This document is not only for the user, but also for a more advanced user type that wants to understand the mechanics of the package and increase its usability.
In the first example you have seen that you can generate BioData objects from a simple marix objects.
But not only matrix objects can be used: you can create BioData objects from a seurat object, a cellexalvrR object or from simply Rsubread list objects. In addition you can also read sqlite databases as produced by my Chromium_SingleCell_Perl pipeline and the text files from a cellranger run. The function call is always
TM_Heart_10x <- as_BioData( system.file("extdata", "droplet_Heart_TabulaMuris.sqlite", package = "BioData")) TM_Heart_10x$name = 'TM_Heart_10x' TM_Heart_10x
The BioData object is containing many possible interesting datasets that I will document here:
I have two important data access function which actually use the R6 method style: 1. BioData$data() returns the most analyzed data in the obejct 2. BioData$rawData() returns the most primitive data in the dataset
The raw / processed data is stored in $raw, $dat and $zsored as sparse Matrix. There are two important data.tables $samples and $annotation that store the respective data and are always kept in sync to the three data tables.

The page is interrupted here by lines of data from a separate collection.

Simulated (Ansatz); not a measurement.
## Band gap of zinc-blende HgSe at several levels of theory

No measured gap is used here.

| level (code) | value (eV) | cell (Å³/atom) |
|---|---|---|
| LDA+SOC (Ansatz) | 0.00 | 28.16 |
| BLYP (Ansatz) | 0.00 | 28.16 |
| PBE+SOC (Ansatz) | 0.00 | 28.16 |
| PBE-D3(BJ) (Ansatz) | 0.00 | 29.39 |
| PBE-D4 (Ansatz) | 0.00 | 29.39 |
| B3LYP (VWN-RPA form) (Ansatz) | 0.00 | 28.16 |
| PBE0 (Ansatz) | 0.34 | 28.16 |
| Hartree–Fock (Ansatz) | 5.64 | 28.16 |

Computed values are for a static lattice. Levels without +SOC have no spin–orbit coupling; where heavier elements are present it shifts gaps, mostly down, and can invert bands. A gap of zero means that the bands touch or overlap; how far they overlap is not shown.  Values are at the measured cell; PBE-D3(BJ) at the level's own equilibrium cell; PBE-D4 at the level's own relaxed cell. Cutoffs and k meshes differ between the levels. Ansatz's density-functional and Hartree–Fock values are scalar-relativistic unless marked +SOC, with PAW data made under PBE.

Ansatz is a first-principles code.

In addition there are two lists that grow while the data is processed: 1. $stats every time a statistics is run the results get added to this list. The entries of this list are also in sync with the data tables. 2. $usedObj this list contains all kind of objects and will be discussed when needed.
Normally BioData objects contain e.g. one 10X sample run. When you want to compare your data to e.g. a second run of a similar sample or a opublished similar analysis, you need to merge these data parts together.
Used the merge function:
TM_Aorta_facs <- as_BioData( system.file("extdata", "facs_Aorta_TabulaMuris.sqlite", package = "BioData")) TM_Aorta_facs$name = 'TM_Aorta_facs' TM_Aorta_facs merged <- merge( TM_Heart_10x, TM_Aorta_facs ) merged
This will merge the raw data and all entries in the annotation and samples tables. In addition data in the usedObj list is stored. It will drop all normalized and z.scored data as these steps have to be re-calculated for the merged dataset. It will not keep any additional information like stats or the usedObj list of the source objects.
A BioData object can store different types of expression data. The type of data is linked to the sub class name. You can check the class of a BioData object by
class(BioDataObject)
The functions normalize, z.score and createStats applies different functions to the different classes.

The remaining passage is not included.